Originally published in the Orange County Business Journal

Thinking of Partnering with a Private Equity Firm?
Here’s What You Need To Know.

By Roger Bulloch, Partner at Brightstar Capital Partners.


As an unprecedented amount of wealth gets transferred from one generation to the next, often through family business ownership, many owners are exploring the possibility of bringing in a capital partner to either facilitate the transition or fund growth. For an increasing number of middle market companies, that partner is
often a private equity (PE) firm. In 2021, US private equity firms closed a record 4,121 transactions to acquire middle market businesses—valued at an aggregate $602.6 billion—around 50% higher than the previous record.
How can you as a business owner know when is the right time to bring in a partner, what to expect from such a partnership, and whether a private equity firm’s specific resources, expertise and culture are a good fit? The questions and answers below provide a good starting point for family business owners who face this important decision.

Why would a family business want to partner with a private equity firm?

The answer ultimately comes down to the individual business owner’s goals and aspirations. Some are primarily interested in a liquidity event. Others believe their businesses have exciting growth potential, which can only be realized through the application of fresh capital and additional expertise. The owner who is seeking to “cash out” may want to sell the business through a sale process to the highest bidder, perhaps a larger competitor. Those who want to stay on and grow the enterprise may be better served by finding a PE partner.

What resources can a private equity firm provide to help my business reach its goals?

PE firms are not all cast from the same mold—they have different investment strategies, sector concentrations, and approaches to their portfolio companies. At Brightstar Capital Partners, we believe the ingredients for a successful partnership are not only access to capital, but also an “Us & Us” model of collaboration with owners. We collectively align on a clear vision of the potential of each portfolio company and utilize a team of partners and advisors with strategic and operational experience to help the business reach that potential. In short, we believe in being a partner that can provide more than just capital, also giving your
business access to new markets and expertise that can help take it to the next level.

Can my family and I maintain our involvement in the business under private equity ownership?

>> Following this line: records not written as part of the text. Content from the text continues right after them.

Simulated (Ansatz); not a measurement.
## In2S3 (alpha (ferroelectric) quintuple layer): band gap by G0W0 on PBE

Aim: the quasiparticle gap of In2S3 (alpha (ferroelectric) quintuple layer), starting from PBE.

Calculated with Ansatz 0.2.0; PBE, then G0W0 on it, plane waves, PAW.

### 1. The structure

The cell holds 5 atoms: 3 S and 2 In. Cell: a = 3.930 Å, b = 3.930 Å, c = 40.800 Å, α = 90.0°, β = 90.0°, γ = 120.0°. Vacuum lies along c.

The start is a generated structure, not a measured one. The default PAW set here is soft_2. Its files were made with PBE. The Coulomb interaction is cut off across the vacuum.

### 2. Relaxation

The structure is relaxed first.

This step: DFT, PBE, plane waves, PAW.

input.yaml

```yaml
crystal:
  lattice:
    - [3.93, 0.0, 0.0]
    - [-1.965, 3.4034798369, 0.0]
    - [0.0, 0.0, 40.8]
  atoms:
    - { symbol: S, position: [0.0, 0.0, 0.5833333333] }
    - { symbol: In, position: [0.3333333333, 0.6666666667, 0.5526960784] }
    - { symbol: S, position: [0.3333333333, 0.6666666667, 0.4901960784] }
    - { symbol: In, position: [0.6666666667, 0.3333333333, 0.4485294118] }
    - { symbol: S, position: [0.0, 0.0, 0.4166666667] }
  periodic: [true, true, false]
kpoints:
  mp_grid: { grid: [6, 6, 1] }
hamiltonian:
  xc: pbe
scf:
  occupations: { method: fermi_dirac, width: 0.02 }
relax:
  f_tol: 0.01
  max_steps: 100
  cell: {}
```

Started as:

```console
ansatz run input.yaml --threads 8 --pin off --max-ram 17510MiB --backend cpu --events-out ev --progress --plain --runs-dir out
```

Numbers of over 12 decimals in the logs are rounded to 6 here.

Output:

Absolutely. I’ve found that, in our most successful investments, the owners’ knowledge of the business and markets, and their relationships with customers and suppliers, are incredibly valuable. Whether the best option is for you to continue to lead the business, or to serve as a strategic advisor on the board of
directors, that role (along with your ownership stake) should be worked out with the PE firm prior to the transaction.

Beyond the sale price, what other factors should I consider?

I would argue that the ability to create longer-term value—not simply the immediate sale price—is the key consideration for owners who plan to remain involved in the business. Having a PE partner who knows your industry sector, and whose team has the relevant knowledge and experience to help scale the business, are critical. Most of all, you need a partner that is aligned with your
goals for the business and with the values upon which it was built—and you can only learn that through extensive discussions.

What’s the best way to engage with a private equity firm; what does the process look like?

There are several foundational steps you should take even before engaging with a PE firm, to put yourself and the business on solid footing. If you have not had an independent audit, you definitely should do so. If the operation has been run informally, with most functions “in the owner’s head”, consider documenting the key processes. Equip yourself with capable, trusted legal and financial advisors. Now, you should be better prepared to have discussions with PE firms about such issues as: whether you will be a co-investor or a minority shareholder, management and board structure, strategic decision-making responsibilities, and, of course, deal structure, valuation and tax implications.

How can I work with a private equity firm to optimize the value of the business for the future?

You’ll want to have in-depth discussions with your potential PE partner about the future opportunities for the business—including growth-oriented strategies in such areas as geographic, channel or product expansion. As part of those discussions, you will want to reach an understanding of the PE firm’s time horizon for realizing
the value of their investment. That will enable you to develop a strategic roadmap and identify the talent, technology, capital, and other resources needed to achieve your collective objectives. To execute on those plans, the PE firm can serve as a source of capital and contribute expertise in such areas as operations, sourcing, marketing, and business development. An acquisition strategy will often be part of the value-creation process. The firm will have a network of relationships to help identify acquisition candidates, and experience in evaluating and integrating

How can I tell if a particular firm is the right partner for me?

Patience is the one of the most important assets in the process of selling a business. Finding the right partner, as in any relationship, takes time. You and your potential PE partners need to get to know one another, and find out if you are aligned on values and vision. Time is an essential part of the process—and an investment in the future success of the business.